Find out how much an hour it costs to run your fan during a heatwave


Sweltering temperatures have hit Britain this week and with millions still working from home, or home-schooling, many are cooped up in properties with no air conditioning. 

Here, This is Money, using figures from Uswitch, reveals the cost per hour of running a number of the most in-demand cooling units and garden must-haves this summer.

Demand for pricey portable air conditioning units has soared over the last few months, but one of these snazzy devices could end up adding an extra £28 to your energy bill a week during peak use, according to the comparison website.

Cooling: The cost of running an air conditioning unit and standard fan varies significantly 

On average, a portable air conditioning unit uses 2.7 kilowatts of energy, and costs 44p an hour to run. 

This is the equivalent of running a washing machine or tumble dryer constantly throughout a 24 hour period.

In the course of a week, and if the device is used for nine hours a day, this could add nearly £120 to your energy bill a month.

When using devices like portable air conditioning units during a heatwave, Uswitch found that most households have them switched on for over nine hours a day, split into 4.3 hours in the daytime and 4.8 hours at night.
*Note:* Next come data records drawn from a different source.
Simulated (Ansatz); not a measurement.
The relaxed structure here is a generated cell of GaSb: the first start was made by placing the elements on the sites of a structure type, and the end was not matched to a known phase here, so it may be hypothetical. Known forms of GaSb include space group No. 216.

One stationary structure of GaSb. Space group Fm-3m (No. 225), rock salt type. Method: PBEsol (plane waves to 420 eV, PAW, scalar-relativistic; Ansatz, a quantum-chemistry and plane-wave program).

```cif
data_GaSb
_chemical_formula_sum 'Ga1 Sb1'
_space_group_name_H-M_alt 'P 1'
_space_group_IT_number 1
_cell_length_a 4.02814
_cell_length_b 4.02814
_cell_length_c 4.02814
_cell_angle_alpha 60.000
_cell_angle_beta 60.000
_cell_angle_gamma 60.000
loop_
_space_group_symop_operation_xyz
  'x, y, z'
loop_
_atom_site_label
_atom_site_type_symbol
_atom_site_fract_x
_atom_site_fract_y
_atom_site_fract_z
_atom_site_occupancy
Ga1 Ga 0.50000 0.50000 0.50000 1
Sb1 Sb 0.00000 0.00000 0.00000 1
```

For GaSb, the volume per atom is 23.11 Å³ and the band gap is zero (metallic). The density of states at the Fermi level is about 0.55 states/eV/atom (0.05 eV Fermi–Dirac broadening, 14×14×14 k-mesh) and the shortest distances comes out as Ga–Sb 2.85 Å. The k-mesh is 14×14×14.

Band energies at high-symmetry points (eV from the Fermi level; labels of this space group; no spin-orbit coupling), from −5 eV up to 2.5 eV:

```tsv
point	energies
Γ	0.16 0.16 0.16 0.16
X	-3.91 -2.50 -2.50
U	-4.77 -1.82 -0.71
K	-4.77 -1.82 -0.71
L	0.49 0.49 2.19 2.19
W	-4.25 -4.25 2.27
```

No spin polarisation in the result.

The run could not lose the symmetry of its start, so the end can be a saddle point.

While portable air conditioning units could end up costing you a small fortune both in up-front costs and your future energy bills, another option to consider during a heatwave is an air cooling unit. 

This differs from a portable air conditioning unit in that it uses water rather than a coolant to lower the temperature of a room.

More than 2million Britons have had their eye on snapping up an air cooler unit this year according to search data and while these can be expensive to buy, they can be cheaper to run than a portable air conditioning unit in the long run.

According to Uswitch’s research, an air cooler uses 75 watts of energy and costs just 1p an hour to run, which is 43p an hour less than many portable air conditioning units on the market.

Meanwhile, a bog standard electric fan uses up around 120 watts of power and costs 2p an hour to run.  

In fact, in exclusive figures seen by This is Money, a Dyson air cooler costing hundreds of pounds could cost around the same to run an hour as a standard tower fan.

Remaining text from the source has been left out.